I've had a look through paint layout conditional keywords and keyword modifiers but none of these seem to offer any solution. My current solution is to create a recursively nested asset listing but that's going to really hurt when it's generated (if I can get it to work).


(Evan Wills) #2

Update

 

The recursive asset listing works... Sort of...

 

When listing less than a couple of thousand URLs it renders, however, when I get over a certain limit (I haven't worked out how many) I get a "504 Gateway Time-out".

 

For anyone who want's to try this at home:

 

I'm using two asset listings.

The first one just uses static root nodes and a custom design to deliver "application/xml" mime type. The "Default Format" has two <DIV>s the first renders the XML for the URL, the second nests the second listing

The second asset listing uses the same static root nodes but with a "Dynamic Parameters" - SESSION Variable Name: list_current_asset_id. The "Default Format" has a linked XML <DIV> from the first asset listing and a nested content div nesting the listing itself.

 

Because we don't want to list certain types of assets but do want to list their children, I'm using custom formats for those assets but not rendering the XML for the URL, only nesting the listing itself. (if that makes any sense at all)


(Tim Davison) #3

You should be able to do this with one asset listing.  In the details section there should be link types to limit it by.  Default is TYPE1+2 for asset listings.  Just changes this to TYPE1 only and that should do what you want. 

 

Direct links only will be limiting you to single parent-child set, which I suppose you could nest recursively in theory, but I'm not sure the 'list_current_asset_id' values updates itself like that, i.e. when it exists one recursive scope I don't think it returns to the enclosing context.


(Evan Wills) #4

Hi Tim

 

When I turn on Type 1 only, I loose all the grand child (and their decedent) assets of the assets of the root node(s).

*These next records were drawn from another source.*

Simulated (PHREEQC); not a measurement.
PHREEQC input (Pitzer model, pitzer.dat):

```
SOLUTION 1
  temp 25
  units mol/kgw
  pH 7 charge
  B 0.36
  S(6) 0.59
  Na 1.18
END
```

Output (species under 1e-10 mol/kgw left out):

The recursive "list_current_asset_id" technique works when I'm listing a subsection of my site (say 3,000 assets) but times out when I try to list my whole site.


(Tim Davison) #5

That's odd.  Make sure direct links only is turned off.  It should follow all TYPE1 links and include the children.

 

Or are there TYPE1's under TYPE2's?  If that's the case then no, they won't be followed. But how would you represent them in the sitemap anyway?

 

E.g.

Root
  |- a (TYPE1)
  |  |- a-a (TYPE1)
  |  |- a-b (TYPE1)
  |  |- a-c (TYPE2)
  |
  |- b (TYPE2)
  |  |- b-a (TYPE1)
  |  |- b-b (TYPE1)
  |  |- b-c (TYPE2)

I would only expect a, a-a, and a-b to be listed.  Nothing under b should be listed.  If you are trying to get the TYPE1's under b to show up, then yeah, you'll need some kind of recursion as you are doing.

 

I was considering if there was a keyword so you could display everything and just hide TYPE2's, or use some if/else to show or hide it but I can't see any keywords for the type linking.

 

And the timeout, I reckon that's just processing of the recursion taking a long time.  Can check /_performance but I reckon you're over the limit.  Can possibly increase the timeout limit for your system, let the system cache handle public performance.


(Evan Wills) #6

That's odd.  Make sure direct links only is turned off.  It should follow all TYPE1 links and include the children.

 

Or are there TYPE1's under TYPE2's?  If that's the case then no, they won't be followed. But how would you represent them in the sitemap anyway?

 

E.g.

Root
  |- a (TYPE1)
  |  |- a-a (TYPE1)
  |  |- a-b (TYPE1)
  |  |- a-c (TYPE2)
  |
  |- b (TYPE2)
  |  |- b-a (TYPE1)
  |  |- b-b (TYPE1)
  |  |- b-c (TYPE2)

I would only expect a, a-a, and a-b to be listed.  Nothing under b should be listed.  If you are trying to get the TYPE1's under b to show up, then yeah, you'll need some kind of recursion as you are doing.

 

I was considering if there was a keyword so you could display everything and just hide TYPE2's, or use some if/else to show or hide it but I can't see any keywords for the type linking.

 

And the timeout, I reckon that's just processing of the recursion taking a long time.  Can check /_performance but I reckon you're over the limit.  Can possibly increase the timeout limit for your system, let the system cache handle public performance.

Hi Tim

 

Trouble is that when you turn off "Direct Links Only", you loose link type filtering, so you get a, a-a, a-b a-c, b, b-a & b-c.

 

Hopefully one of the Squiz crew will chime in with some advice.

 

PS: Thanks for your input though.


(Tim Davison) #7

Trouble is that when you turn off "Direct Links Only", you loose link type filtering

 

Hmm, I did not know that.  Useful piece of information I'm filing in my head for the future.


(Bart Banda) #8

What's the reason for not using a sitemap asset to generate the sitemap? It's no surprise that recursively nesting in an asset listing with that many pages times out, would need a big web/php memory limit set in order to achieve it. 

 

By the way, we are adding a new feature soon that will allow you to sort by tree order without having direct links turned on.


(Evan Wills) #9

Hi Bart.

 

No. It's definitely no surprise that the recursive listing doesn't work.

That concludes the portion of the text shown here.